Battery recyling startup wins Amazon's backing

I have mixed feelings about this one:

Tesla cofounder JB Straubel has been funded by Amazon for Redwood Materials, a start-up aiming to extract lithium, cobalt and nickel from old smartphones and other electronics for reuse in new electric batteries.

:arrow_right: Full story here (via Ars Technica)

While recovering these kinds of materials from discarded electronic devices is certainly a step in the right direction, for me, one of the commentors sums this up nicely:

And when people ask “Why does right to repair matter?” - this sort of thing is why.

Yes, it’s good to recycle the waste when possible, but the jump to recycling as the first option misses, entirely, the older phrasing - “Reduce, Reuse, Recycle.” Recycling was the last step, not the first.

An older phone, able to be repaired, isn’t in a landfill in the first place, though the battery is usually the weak point.

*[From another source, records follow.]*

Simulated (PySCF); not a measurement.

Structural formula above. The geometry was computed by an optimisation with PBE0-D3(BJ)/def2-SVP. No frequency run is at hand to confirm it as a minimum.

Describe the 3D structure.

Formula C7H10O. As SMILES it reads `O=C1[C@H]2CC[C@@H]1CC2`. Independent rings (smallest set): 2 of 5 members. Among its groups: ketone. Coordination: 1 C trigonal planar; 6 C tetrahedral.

Given Amazon’s own record when it comes to producing unrepairable, faulty/dangerous devices, investing in a recycling startup strikes me as an attempt to pay lip service to its climate pledges while essentially doing nothing to address more fundamental issues with its business model.

But perhaps I’m being too cynical here?

(In any case, it’s nice to see Ars readers on board with the Right to Repair!)

Eric Lundgren, famously imprisoned — with a nod from Microsoft — for distributing Windows recovery discs, is now in the lithium recycling business. He might be a more credible “recycler” although he appears to be focusing on reuse of batteries.